As California enters a forth year of unrelenting drought, more students in Monterey County seem to be thinking about the importance of water in their future. This was evident at the Monterey County Science and Engineering Fair held last weekend on the campus of California State University – Monterey Bay. Of approximately 350 projects, 63 were water-related. A three-judge team considered 9 finalists before choosing the winner of this year’s “Water For Our Future” award.
Sponsored by CSUMB’s Watershed Institute and Stanford’s Hopkins Marine Station, this special award recognizes projects that seek ways to solve a water shortage at home, at school (work), or on the farm. This year’s winner was Megan Tang of York School. The title of her project was, “Effects of Windbreaks In Reducing Agricultural Water Usage.”

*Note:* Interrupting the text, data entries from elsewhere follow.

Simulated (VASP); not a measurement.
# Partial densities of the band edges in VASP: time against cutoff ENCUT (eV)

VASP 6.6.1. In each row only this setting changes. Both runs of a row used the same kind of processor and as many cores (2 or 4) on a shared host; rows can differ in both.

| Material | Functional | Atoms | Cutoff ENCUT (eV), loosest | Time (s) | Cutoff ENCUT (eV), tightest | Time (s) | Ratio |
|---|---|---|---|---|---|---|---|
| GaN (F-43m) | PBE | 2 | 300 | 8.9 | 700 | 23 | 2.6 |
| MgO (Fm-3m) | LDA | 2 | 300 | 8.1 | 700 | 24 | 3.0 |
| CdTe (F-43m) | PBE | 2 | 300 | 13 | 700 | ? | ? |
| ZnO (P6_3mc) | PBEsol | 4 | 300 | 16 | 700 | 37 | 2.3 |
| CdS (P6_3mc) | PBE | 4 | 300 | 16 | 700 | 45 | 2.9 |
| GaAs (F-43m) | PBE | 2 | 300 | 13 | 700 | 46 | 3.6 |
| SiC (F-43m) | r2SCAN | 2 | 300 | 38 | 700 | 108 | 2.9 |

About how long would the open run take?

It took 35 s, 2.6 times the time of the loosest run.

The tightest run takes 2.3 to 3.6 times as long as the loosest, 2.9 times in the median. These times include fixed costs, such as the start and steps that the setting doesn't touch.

Megan is very interested in water conservation. During these last few years of drought, she realized conservation has become a top priority, especially in agriculture where irrigation demands in some parts of California have already exceed supply. She decided to focus her attention on ways to conserve agricultural water by managing water loss on farms. In her project’s Introduction she writes,
“In the world, 60% of available freshwater is used for irrigation, but this water is lost mostly through evaporation by wind, the sun, and soil properties.”
Megan understood how wind and rising temperatures could increase evaporation. She had read how windbreaks could help lower water loss in fields. Thus, she decided to design an experiment to quantify how effective windbreaks were at conserving soil moisture, which could help reduce the use of agricultural water.
First, she constructed two model farm fields – one with a windbreak (test plot), the other without (control). Soils for each model were equally moistened in a single tub then spread out across the two fields. Small shrubs were used to mimic “deciduous trees,” typical of windbreaks while household fans were used to generate winds. After preliminary runs to assess air flow and wind velocity in her experimental design, she was ready to put her question to the test: Would fields with windbreaks maintain higher soil moisture levels than those without? Fans blew across the “fields” at three different speeds (low, medium, high) for 10 hours. Temperatures and soil moistures were monitored and recorded. Experiments were then repeated. What the judges liked most about this project was the simple, yet eloquent use of logic in the experimenter’s design and execution, as well as the clear conclusions that followed. Megan showed how fields with windbreaks did indeed maintain higher soil moisture. Her study concluded that windbreaks reduced water loss by an average of 4%.
The study also revealed an interesting caveat. At faster wind speeds, airflow across fields with windbreaks displayed a non-linear pattern. That is, speed rose slightly about 2 meters behind the windbreak then abruptly dropped (see Graph, Figure 2). This suggests that when winds blow strongly across a field, water loss is best minimized at a certain distance away from the windbreak, not right next to it. Interesting! Windbreaks are nothing new. Farmers have used them for thousands of years to prevent soil erosion, optimize crop production, and even conserve water. But to see this simple, inexpensive technology on display at a science fair showing a 4% drop in water loss made me pause – I remembered a very similar result stated during a water forum last October. The forum, New Directions for U.S. Water Policy (for link, click here),” included some of our Nation’s top experts who spoke about looming water concerns. What I remembered was this:
“A 9% reduction in agricultural water consumption would double the amount of water currently available to residential, commercial, and industrial users.”
The speaker (Robert Glennon, University of Arizona) explained the importance of this fact in a paper he co-authored with others as follows: One acre-foot of water (about 326,000 gallons) used to grow alfalfa generates roughly $920. The same amount used to grow lettuce (in Arizona) generates $6000. But an acre-foot of water used by Intel to produce microprocessors for computers brings in $13 million. The arithmetic, he said, was intriguing. In other words, it is not just farmers who need water. We all do. But we also need farms to produce the food we eat. Hence, water solutions in the future must include innovative ways to irrigate farms while leaving enough water behind for the many other uses that benefit our State. Eighty percent of California’s water is used by agricultural. Better water management and conservation practices are needed for our future. Windbreaks can save farms water. Although trees (that consume water) are often used, I hope Megan’s project inspires creative ideas in landscaping that lower wind speeds, conserve soil moisture, and reduce the need of water for irrigation. Again, congratulations to Megan Tang and York School for winning this year’s Water For Our Future award!